EHTB Under The Gun
Wainscott residents involved with a class action lawsuit against the Town of East Hampton want the municipality to pay costs associated with getting Suffolk County Water installed in their homes.
Daniel Osborn, the attorney representing the residents, sent the town a letter last week. He urged the town to find a way to pay for each home in Wainscott to get connected to the water mains that have now been installed.
“As you know, the town has stated that it cannot legally pay for such work on the grounds that it cannot use public funds to confer a benefit on an individual resident. The problem is, the majority of Wainscott residents simply do not have the financial means to write a check for tens of thousands of dollars to get connected,” Osborn said in an email to clients. Adding to his contention is that the private drinking wells were likely
contaminated by the town’s airport operations.
“Notwithstanding the town’s proclamation about its inability to pay, I have to believe that there is some way around this prohibition, particularly because we are talking about drinking water. The town must be able to invoke some emergency power or pass some emergency legislation to allow it to pay for the connections. The town needs to be creative and find a way. It is not fair for the residents to have to wait to win the class action lawsuit or pay the extortionate rates charged by Asplundh in order to get clean water,” Osborn wrote.
Meanwhile another citizen’s group, the Citizens for the Preservation of Wainscott, notified the town via letter last week that it is ramping up for possible legal action over Deepwater Wind’s proposal to bring a cable from its South Fork Wind Farm ashore at Wainscott. “Residents are acutely aware about the lack of transparency and the flawed decision-making process shown by the town,” the letter stated.

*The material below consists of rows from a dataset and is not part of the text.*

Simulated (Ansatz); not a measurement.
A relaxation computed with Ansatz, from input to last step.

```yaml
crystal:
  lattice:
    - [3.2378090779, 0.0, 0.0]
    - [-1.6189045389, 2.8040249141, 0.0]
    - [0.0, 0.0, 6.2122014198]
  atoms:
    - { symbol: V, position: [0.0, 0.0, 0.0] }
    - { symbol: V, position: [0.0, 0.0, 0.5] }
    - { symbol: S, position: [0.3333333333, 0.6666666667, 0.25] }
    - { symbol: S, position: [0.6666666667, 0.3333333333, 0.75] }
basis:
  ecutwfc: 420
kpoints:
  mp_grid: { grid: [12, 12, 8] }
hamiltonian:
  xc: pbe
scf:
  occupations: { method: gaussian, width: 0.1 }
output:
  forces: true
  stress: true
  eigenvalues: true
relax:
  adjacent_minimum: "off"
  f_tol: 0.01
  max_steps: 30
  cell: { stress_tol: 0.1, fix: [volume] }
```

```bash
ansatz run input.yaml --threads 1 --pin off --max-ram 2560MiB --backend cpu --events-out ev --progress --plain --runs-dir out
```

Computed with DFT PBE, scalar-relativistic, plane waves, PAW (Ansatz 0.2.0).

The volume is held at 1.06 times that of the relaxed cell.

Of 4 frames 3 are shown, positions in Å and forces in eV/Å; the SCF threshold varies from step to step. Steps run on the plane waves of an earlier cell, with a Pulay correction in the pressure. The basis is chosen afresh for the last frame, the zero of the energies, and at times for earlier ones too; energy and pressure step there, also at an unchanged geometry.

The attorney David Seiler of Friedman Kaplan made that clear in the missive that the town shouldn’t have green-lighted the Deepwater request for access to Beach Lane because “doesn’t have sufficient information.”
“The town board’s process regarding Deepwater’s Proposal has obviously been flawed,” the attorney wrote. “Deepwater doubled the potential voltage to run under Wainscott Beach to 460,000V from 230,000V, even though Deepwater’s own electric and magnetic safety study only purports to address the effects of a 138,000V transmission line.”